Guchhupani. aka Robber’s Cave. Go there, if you think you have the “IT” to face the impish jokes of waters chuckling at your ineptitude. Or if you are not shy of floundering as her rush engulfs you, only up to your calves maybe, or knees, or thighs (I don’t know your height, you see), but engulfing you nevertheless. In her impatient hurry to meet the yet-unknown fate, she rushes on. Or perhaps you are the kind with the “IT” to wade her waters against the flow, you who can appreciate her power. And while you are doing so, look up. The sky peers in at you from between just an itty-wide gap between giant crags. As you walk in this tunnel from heaven-hell (especially after an almost unprecedented monsoon), if you are me, you will feel an urgency to soak it all in. The weathered rocks on two sides, the blue sky amidst a shock of green, oh-so green life high up, and she – the stream, laughing under your feet. Not shy of their being, they aren’t.
So the earnest B, and I, his fanciful wife took it upon ourselves to road ourselves a little on an exceptionally aimless day. When we want to ‘road’ and the day is exceptionally aimless, we set out to Mussourie to sit in our favourite Clock Tower cafe for some black coffee. So, we set out. Halfway on the Rajpur road, a tug of guilt nudged us to remember that we hadn’t seen much of Doon. The place that housed us, and so very well at that. We took a quick turn. To where, but? We didn’t know yet.
Guchhupani. Had it been Facebook, my dying addiction, I’d have added a cute smilie. But it is not. So I won’t. But the name still brings a smile. Why? Well, I am a sucker for awesome.
This cave, as it is surprisingly called (I didn’t see any) was Sultana’s cave. Grapevines are a little entangled, but what the most popular ones claim is that Sultana the Robber (aka Sultana Daakoo) was a Robin Hood of sorts of this region and a big-pain-in-all-parts for the British. If you can read Hindi, here’s an article on him. Since I am deviating from the original awesomeness, I’ll pull myself back to it. Some other time about the said robber. We grew up reading about him in Amar Chitra Kathas… Well, whatever.

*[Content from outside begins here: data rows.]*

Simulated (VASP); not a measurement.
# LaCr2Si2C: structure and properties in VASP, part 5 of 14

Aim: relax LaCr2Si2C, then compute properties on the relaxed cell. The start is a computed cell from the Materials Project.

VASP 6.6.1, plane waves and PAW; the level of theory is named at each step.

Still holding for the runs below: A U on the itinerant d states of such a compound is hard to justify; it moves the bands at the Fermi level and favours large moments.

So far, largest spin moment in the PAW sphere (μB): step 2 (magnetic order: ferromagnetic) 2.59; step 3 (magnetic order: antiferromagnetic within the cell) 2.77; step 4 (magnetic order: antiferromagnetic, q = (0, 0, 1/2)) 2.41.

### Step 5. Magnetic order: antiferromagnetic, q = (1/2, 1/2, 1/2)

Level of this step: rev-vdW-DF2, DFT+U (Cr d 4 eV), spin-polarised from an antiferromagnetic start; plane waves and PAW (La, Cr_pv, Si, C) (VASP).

Let’s move on to the matter at hand. Robber’s cave used to be one of his many hideouts. I can see why. Most sensible people will say thanks but no thanks and either walk away, or sit under one of those thatched huts they serve Maggi noodles in, and wonder at the world’s foolish robbers. But, if you are foolish (even if not a robber, Robin Hood or otherwise), you will imagine walking up the stream. Sure enough. You will go towards the collection of craggy, humongous rocks. There you will see that the stream is flowing out of those crags. Here, you will need to be much more than fanciful and foolish. You need to belong to a clan of die-hard explorers. You will pull up your jeans legs (if you are foolish enough to wear anything longer than shorts to such a place. We can be excused, we were aimless), remove your shoes (or wear strap sandals aka floaters in the world I live in), and wade in the almost-fierce waters. If you are bare feet and have cracked soles, this is the best pedicure ever. Trust me. I never lie about these things. The relentless rubbing of smooth, round pebbles on your soles that sometimes turns into a jagged shock is a great way to turn those paws into good-as-new kissables. So. You move on, ever grinning with pride derived from your clan of relentless hopefuls. The water is now deeper, reaching up to your calves, sometimes threatening to sweep you off your feet. Up ahead, the mouth of the ‘cave’ looks almost inviting. The grey-green water is almost pool-like, you can see the mouth narrowing back again on the other side. Adventure beckons, as you insist on prolonged pedicure.
As you reach the other side of the mouth, ready to flounder into the belly, the sky opens up. Well yes, it was still above you when you last saw, but this is beyond something else. Tall walls of grim rock reach up to the sky, but before they do, they make room for some trees. So, your vision includes, what seems like a kilometer of rock elevated upwards, the green, oh-so green brush, and the blue sky. Just an itty bit of blue line. Juxtaposed with the golden of the sun… Water trickles down along the face of the craggy ‘cave’ sometimes escaping the surface and falling down on you in rain-like elixir of cool, cool water. If you forgot the chuckling stream below your current vision, come back, because it is getting nastier. Deeper water, faster speed. And this goes on until you reach what? The belly? No! The source of the water. And the sound! Listen to it. It’s the best ever celebration of freedom towards unknown, unchartered lands. You, if you are me, will soak it all in and wade back towards these very lands. This time along with the chuckling, impish stream. Wading with the flow. And by the time you reach the place where you pulled up your jeans, your pedicured, kissable soles will be ready.
P.S. I didn’t see a cave doesn’t mean there isn’t one.
P.P.S. Though the picture above shows wet jeans legs not-pulled-up, the fact remains that I had some sense of fuss to pull them up. They rolled back to meet the waters, much to my relief. For I am, after all, fanciful.